From: Sasha Levin <sashal@kernel.org>
To: linux-kernel@vger.kernel.org, stable@vger.kernel.org
Cc: Chuck Lever <chuck.lever@oracle.com>,
Anna Schumaker <Anna.Schumaker@Netapp.com>,
Sasha Levin <sashal@kernel.org>,
linux-nfs@vger.kernel.org, netdev@vger.kernel.org
Subject: [PATCH AUTOSEL 4.20 304/304] xprtrdma: Don't wake pending tasks until disconnect is done
Date: Mon, 28 Jan 2019 10:43:41 -0500 [thread overview]
Message-ID: <20190128154341.47195-304-sashal@kernel.org> (raw)
In-Reply-To: <20190128154341.47195-1-sashal@kernel.org>
From: Chuck Lever <chuck.lever@oracle.com>
[ Upstream commit 0c0829bcf51aef713806e49b8ea2bac7962f54e2 ]
Transport disconnect processing does a "wake pending tasks" at
various points.
Suppose an RPC Reply is being processed. The RPC task that Reply
goes with is waiting on the pending queue. If a disconnect wake-up
happens before reply processing is done, that reply, even if it is
good, is thrown away, and the RPC has to be sent again.
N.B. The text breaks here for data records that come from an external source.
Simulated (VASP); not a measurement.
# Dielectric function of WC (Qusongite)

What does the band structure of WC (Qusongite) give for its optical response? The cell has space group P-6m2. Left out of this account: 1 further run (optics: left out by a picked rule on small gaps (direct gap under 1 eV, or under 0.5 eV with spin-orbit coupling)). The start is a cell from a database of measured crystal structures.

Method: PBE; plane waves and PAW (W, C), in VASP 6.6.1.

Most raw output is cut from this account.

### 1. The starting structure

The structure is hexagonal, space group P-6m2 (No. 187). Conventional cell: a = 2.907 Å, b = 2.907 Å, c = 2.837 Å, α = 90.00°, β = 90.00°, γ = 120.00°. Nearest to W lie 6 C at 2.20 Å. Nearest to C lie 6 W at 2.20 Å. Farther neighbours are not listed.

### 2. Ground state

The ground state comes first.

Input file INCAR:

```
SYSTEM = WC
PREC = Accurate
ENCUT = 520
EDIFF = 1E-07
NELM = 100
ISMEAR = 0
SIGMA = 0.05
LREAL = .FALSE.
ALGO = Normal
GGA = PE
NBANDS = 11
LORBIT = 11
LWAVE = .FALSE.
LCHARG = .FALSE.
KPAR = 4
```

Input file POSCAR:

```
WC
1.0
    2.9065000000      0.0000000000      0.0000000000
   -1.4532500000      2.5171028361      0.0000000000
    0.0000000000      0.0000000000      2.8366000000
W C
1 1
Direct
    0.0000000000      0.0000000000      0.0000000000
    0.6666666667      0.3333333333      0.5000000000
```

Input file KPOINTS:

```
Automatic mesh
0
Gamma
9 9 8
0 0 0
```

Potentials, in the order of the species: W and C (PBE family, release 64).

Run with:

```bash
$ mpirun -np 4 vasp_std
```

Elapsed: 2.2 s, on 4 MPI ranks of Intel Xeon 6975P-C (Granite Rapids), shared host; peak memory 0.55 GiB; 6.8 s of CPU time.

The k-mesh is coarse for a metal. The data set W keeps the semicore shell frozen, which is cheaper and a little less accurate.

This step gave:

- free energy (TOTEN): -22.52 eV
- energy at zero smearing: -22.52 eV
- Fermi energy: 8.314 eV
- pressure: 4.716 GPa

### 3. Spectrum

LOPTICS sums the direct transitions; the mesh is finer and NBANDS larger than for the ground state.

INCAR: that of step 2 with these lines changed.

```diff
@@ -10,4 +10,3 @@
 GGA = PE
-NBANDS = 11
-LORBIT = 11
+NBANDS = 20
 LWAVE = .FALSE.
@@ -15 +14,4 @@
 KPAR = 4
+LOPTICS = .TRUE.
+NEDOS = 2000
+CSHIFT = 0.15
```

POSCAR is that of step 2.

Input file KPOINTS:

This window apparently does not exist for socket transports because
there is a lock held while a reply is being received which prevents
the wake-up call until after reply processing is done.
To resolve this, all RPC replies being processed on an RPC-over-RDMA
transport have to complete before pending tasks are awoken due to a
transport disconnect.
Callers that already hold the transport write lock may invoke
->ops->close directly. Others use a generic helper that schedules
a close when the write lock can be taken safely.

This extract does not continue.